Be Holy, Know Why
Section 2.3 of 1 Peter (1 Peter 1:14-21)
As obedient children, do not be conformed to the former lusts which were yours in your ignorance, but like the Holy One who called you, be holy yourselves also in all your behavior; because it is written, “YOU SHALL BE HOLY, FOR I AM HOLY.”
If you address as Father the One who impartially judges according to each one’s work, conduct yourselves in fear during the time of your stay on earth; knowing that you were not redeemed with perishable things like silver or gold from your futile way of life inherited from your forefathers, but with precious blood, as of a lamb unblemished and spotless, the blood of Christ.
For He was foreknown before the foundation of the world, but has appeared in these last times for the sake of you who through Him are believers in God, who raised Him from the dead and gave Him glory, so that your faith and hope are in God.
After sub-sections one and two of the second section of the First Letter of Peter, we see the author move into something of a period of instruction. The two previous sub-sections had a dominate focus on the salvation with which we are to have our hope. Regardless of what happens to us in this world, so long as our faith and hope are in God, this salvation is guaranteed to us. So, one could only imagine hearing someone say, “Well, yeah, that is great and all, but what are we to do in the mean time? I mean….people are trying to kill us over here, teacher!” This, again, really follows closely with the logical steps that are followed in attempting to console a loved one during a time of great strife and difficulty. Once you establish the bigger picture, and try to draw the individual out of the little picture that they have themselves all wrapped up in, you begin to tell them what they should do because of it.

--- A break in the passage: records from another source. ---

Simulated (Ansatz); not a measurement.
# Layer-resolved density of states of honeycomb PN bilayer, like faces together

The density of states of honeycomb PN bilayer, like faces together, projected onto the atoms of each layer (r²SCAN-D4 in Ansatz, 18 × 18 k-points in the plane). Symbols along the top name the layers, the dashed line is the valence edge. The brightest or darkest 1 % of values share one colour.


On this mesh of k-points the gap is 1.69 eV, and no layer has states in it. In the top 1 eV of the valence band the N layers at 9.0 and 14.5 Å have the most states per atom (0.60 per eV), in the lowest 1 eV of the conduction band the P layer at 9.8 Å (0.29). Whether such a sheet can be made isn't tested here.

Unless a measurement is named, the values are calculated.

This sub-section starts out with the use of “obedient children” as the analogy that brings across Peter’s point. As with all letters of the time, ever line of ink counts, and you only want to include those things which are of the greatest importance. So it is clear that there was careful consideration of what needed to be said. As Christians, we accept the reality that the apostles were most certainly guided by the Holy Spirit in all they did. From their miracle working to their proclamation of the Gospel, the Holy Spirit’s presence was clearly with them, and was the driving force behind the early growth of the church. So, it would be quite unreasonable to conclude that their writings were not also done at the hand of the Holy Spirit as well through the author. With that said, why go to the analogy of an obedient child?
Lets take a look at the Greek words for a moment here. Obedient is the translation of the Greek word that is transliterated as “Hupakoe” (hoop-ak-o-ay’). It implies the obedience to another’s counsel or guidance and direction. Children is translating the Greek “Teknon” (tek’-non). This term for children is one of endearment. It implies “my child” as one might imagine a loving and compassionate mother saying to little boy who has done something great and full of love for her (NTGL-NAS). In these two words we come to understand this not in the rather sad “modern” sense of the term (as so many regard raising an ‘obedient’ child as a negative now-a-days, as though it were abuse!) but in the way that draws a sense of honor and dignity. For a child to be obedient to his or her parent (in this biblical sense), they must heed the guidance and direction for life that the parent provides to them. From the Hebrew standpoint, as well as the Greek, the idea suggests a child that is truly becoming a Son or Daughter, as opposed to just offspring. They are taking on the beliefs and way of life of the family, truly living up to their position and abilities. While many may attempt to utilize this verse as a means to demean Christian teaching as tyrannical to children, forcing indoctrination and the like, the reality is quite the opposite.
Verse fifteen and sixteen follow up this call to obedience as children striving to be like their father with a universal principle of behavior for all Christians. Repentance implies a refusal to continue old ways in order to seek only something new. Here, Peter is telling these new Christians to not allow themselves to fall back to their old habits. An important term is used here, and that is “ignorance.” As Peter tells them to not be “conformed” (helps to understand his use of that term here in light of the previous paragraphs here, doesn’t it?) to their “former lusts,” he is stating that their behavior came from ignorance. Ignorance from what, you might ask? There appears to be no explicit explanation of what their ignorance was in, but within the fuller context of the historical, cultural, and biblical realities, it is clear he means ignorance of the Gospel.
He continues with the needs for them to “holy” in their behavior. Just as the ancient Israelites were told “You Shall Be Holy, for I am Holy,” so to is Peter making the same point. They are Christians now, claiming faith in the one true God and the salvation brought by Jesus. This should result in their decision to recognize themselves as something separate and apart form the world around them. After all, that is the meaning of Holy, to be set apart, most specifically, set apart for God. Just as God is set apart from the world, so to must we behave as those who are set apart from the world.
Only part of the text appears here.